TALLINN, Estonia (AP) — Russia and Belarus signed a deal Thursday formalizing the deployment of Moscow’s tactical nuclear weapons on the territory of its ally, although control of the weapons remains in the Kremlin.
Russian President Vladimir Putin announced the deployment of the shorter-range weapons in Belarus earlier this year in a move widely seen as a warning to the West as it stepped up military support for Ukraine.
When the weapons would be deployed wasn't announced, but Putin has said the construction of storage facilities in Belarus for them would be completed by July 1.
Also unclear is how many nuclear weapons would be kept in Belarus. The U.S. government believes Russia has about 2,000 tactical nuclear weapons, which include bombs that can be carried by aircraft, warheads for short-range missiles, and artillery rounds.
Tactical nuclear weapons are intended to destroy enemy troops and weapons on the battlefield. They have a relatively short range and a much lower yield than nuclear warheads fitted to long-range strategic missiles that are capable of obliterating whole cities.
Speaking in Moscow, Belarus President Alexander Lukashenko said “the movement of the nuclear weapons has begun,” but was not clear whether any actually had arrived in his country. Lukashenko, who sparked rumors of being seriously ill when he cut short a Victory Day appearance in Red Square on May 9 before resurfacing in public May 15, was attending a meeting of the Supreme Eurasian Economic Council with Putin and leaders of Armenia, Kazakhstan and Kyrgyzstan.
The signing of the deal came as Russia prepared for a counteroffensive by Ukraine. Both Russian and Belarusian officials also framed the step as driven by hostilities from the West.
“Deployment of nonstrategic nuclear weapons is an effective response to the aggressive policy of countries unfriendly to us,” Belarusian Defense Minister Viktor Khrenin said in Minsk at a meeting with his Russian counterpart, Sergei Shoigu.
“In the context of an extremely sharp escalation of threats on the western borders of Russia and Belarus, a decision was made to take countermeasures in the military-nuclear sphere,” Shoigu added.
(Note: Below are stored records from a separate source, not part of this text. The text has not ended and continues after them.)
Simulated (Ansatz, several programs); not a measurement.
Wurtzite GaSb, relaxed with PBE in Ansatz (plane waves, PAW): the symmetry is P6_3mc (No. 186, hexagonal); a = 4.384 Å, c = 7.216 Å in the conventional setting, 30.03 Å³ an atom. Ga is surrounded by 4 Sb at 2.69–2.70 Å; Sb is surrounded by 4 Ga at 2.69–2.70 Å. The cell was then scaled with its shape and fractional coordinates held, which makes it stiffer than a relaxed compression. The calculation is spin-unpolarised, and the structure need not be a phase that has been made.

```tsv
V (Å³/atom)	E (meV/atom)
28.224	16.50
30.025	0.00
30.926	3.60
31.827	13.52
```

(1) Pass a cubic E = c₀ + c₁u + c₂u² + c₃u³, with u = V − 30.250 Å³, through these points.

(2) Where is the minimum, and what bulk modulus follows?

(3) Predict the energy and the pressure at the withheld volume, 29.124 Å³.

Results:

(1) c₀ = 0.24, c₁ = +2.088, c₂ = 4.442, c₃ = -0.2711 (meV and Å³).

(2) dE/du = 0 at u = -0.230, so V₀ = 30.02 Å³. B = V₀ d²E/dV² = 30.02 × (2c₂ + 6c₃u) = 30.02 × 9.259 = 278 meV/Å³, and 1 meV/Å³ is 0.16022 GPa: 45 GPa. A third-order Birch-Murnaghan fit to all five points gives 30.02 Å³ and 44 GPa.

Putin has argued that by deploying its tactical nuclear weapons in Belarus, Russia was following the lead of the United States, noting that the U.S. has nuclear weapons based in Belgium, Germany, Italy, the Netherlands and Turkey.
Exiled Belarusian opposition leader Sviatlana Tsikhanouskaya condemned the move.
“We must do everything to prevent Putin’s plan to deploy nuclear weapons in Belarus, as this will ensure Russia’s control over Belarus for years to come,” Tsikhanouskaya told The Associated Press. “This will further jeopardize the security of Ukraine and all of Europe.”
Independent Belarusian military analyst Aliaksandr Alesin said about two-thirds of Russia’s arsenal of medium-range nuclear-tipped missiles were held in Belarus during the Cold War, adding that there are dozens of Soviet-era storage facilities that could still be used.
Soviet nuclear weapons stationed in Belarus, Ukraine, and Kazakhstan were moved to Russia in a U.S.-brokered deal after the dissolution of the Soviet Union in 1991.
Khrenin also announced plans to “build up the combat potential of the regional grouping of Russia and Belarusian troops,” including the transfer to Minsk of the Iskander-M missile system, capable of carrying a nuclear charge, and the S-400 anti-aircraft missile system.
Russia and Belarus have an alliance agreement under which the Kremlin subsidizes the Belarusian economy, via loans and discounted Russian oil and gas. Russia used Belarusian territory as a staging ground for invading neighboring Ukraine and has maintained a contingent of troops and weapons there.